DYS and Vistro team up to create travel app for students
Everyone knows the challenges of commuting daily. For students, it’s often a rat race, trying to get a seat on a bus. Couple that with ageing bus fleets and there’s the chance that you arrive at your destination later than you need to. But more than just improving the situation for students, a new app, which is set to launch, is designed to improve safety. Dale McDougall explains in the following report.
How do we make our kids safer? That’s one question that the Department of Youth Services is trying to answer with a new app. According to Director Kevin Cadle, this travel app helps parents see where their children are going – and to catch a bus to go school on time.
Kevin Cadle – Director of Youth Services: “We look at our student’s security and we do recognize that a lot of parents are working, not being at home sometimes children need to reach babysitters, sometimes children need to get home to do homework and do other chores and the reality of it is that it eases the minds of parents to know that their children are going to school and getting back home. We’ve had a lot of young persons being missing and so this definitely assists in ensuring that we curb the level of young persons who are missing or young persons who are not doing what they’re supposed to do.”
The Department teamed with Aziel Ku, the mastermind behind Vistro. Ku says that this collaboration was born out of stories, where children sometimes are left unattended on public transportation.
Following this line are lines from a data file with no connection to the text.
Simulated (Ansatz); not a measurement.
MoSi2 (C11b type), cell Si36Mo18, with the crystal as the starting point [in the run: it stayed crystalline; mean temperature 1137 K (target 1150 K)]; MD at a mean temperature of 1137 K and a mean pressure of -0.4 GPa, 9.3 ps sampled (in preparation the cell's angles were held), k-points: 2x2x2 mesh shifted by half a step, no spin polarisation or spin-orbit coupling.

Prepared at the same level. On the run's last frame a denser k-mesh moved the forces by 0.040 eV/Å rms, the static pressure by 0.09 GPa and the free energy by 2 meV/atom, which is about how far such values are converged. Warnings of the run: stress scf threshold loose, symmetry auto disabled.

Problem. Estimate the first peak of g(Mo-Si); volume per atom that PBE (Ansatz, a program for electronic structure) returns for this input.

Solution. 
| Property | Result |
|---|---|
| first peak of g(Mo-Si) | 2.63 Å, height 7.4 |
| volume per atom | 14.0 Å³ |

Aziel Ku – Developer Vistro & Transit Belize: “We believe that technology can help us move forward using it right and using it healthy and so we had seen how Vistro had grown a lot and we had seen that there could be use for other services and we were waiting for the bus weekends and we couldn’t have that and I met with a family member that said that her child she sent him on the bus and he slept and he went to another direction and the bus owner didn’t even realize that and so we saw we could provide that security then.”
So how it works is that the bus conductor downloads a version of the app, which allows him or her to scan the students when they board. Parents can actually write down the unique ID on a slip of paper and the app deciphers it and then the parent – on their version of the app – can be notified when the student’s ID is scanned.
Aziel Ku – Developer Vistro & Transit Belize: “Once they do that the parent’s app gets notified through their account that their child is already on the bus so it’s not an account that is linked to any social security account it’s a new ID that the Department of Youth Services will be giving to them so that even if someone gets access to that the IDs don’t do anything outside the app and so a parent can see when their child has arrived, gotten on the bus and see when they arrived at the bus both when they go to school and when they come back from the school.”
And the bus can be tracked in real-time as well. That way it helps parents – during the big rush in the mornings, for example – to determine when and how far the next bus is. But how do we fix the gaps with irregular services offered at times in public transport? That’s where the Ministry of Transport comes in. Chief Transport Planner Shanoy Gentle spoke about it.
Shanoy Gentle – Chief Transport Planner: “Currently transport is actually in the process of our own reform so we’re looking for ways whereby we can also improve the industry that we are in for our commuters and our operators as well. So we’re looking at this and we’re seeing the bigger picture here and we want to see what the Department of Youth Services will do with it because we also have the idea of creating a ticketing system and to have ways of how commuters can also track buses because we’re constantly having complaints saying that we’re at the terminals too long or at the road side for hours and hours and there’s no bus. So this was really a great opportunity for us to be here this morning to see what Aziel is doing.”
Ku is not going it alone. Cadle says this is part of a collaborative approach to improve the lives of young people in Belize.
Kevin Cadle – Director of Youth Services: “Everything is about a multisectoral approach. You need to have a community to be able to actually get things done and so with that we recognized that parents need to be involved, schools need to be involved, the transport system needs to be involved, definitely the Department of Transport needs to be here with us, key personnel within our department in IT need to be involved, the police needs to be involved with this whole concept, LIU definitely is going to be involved with it because they’re our partners as well as all the other stakeholders especially UNICEF needs to be involved and so with us coming together we have sat at the table before this is not the first that we’re doing it with this particular discussion or this particular project but we have all come together and recognized that there is a need to have this done.”
The apps are end-to-end encrypted, which means that the data on the app is safe and not shared with anyone. A pilot project for about 500 students in the Belize District launches in February and if all goes as planned, there will be a national rollout later in the year. Dale McDougall, Love News.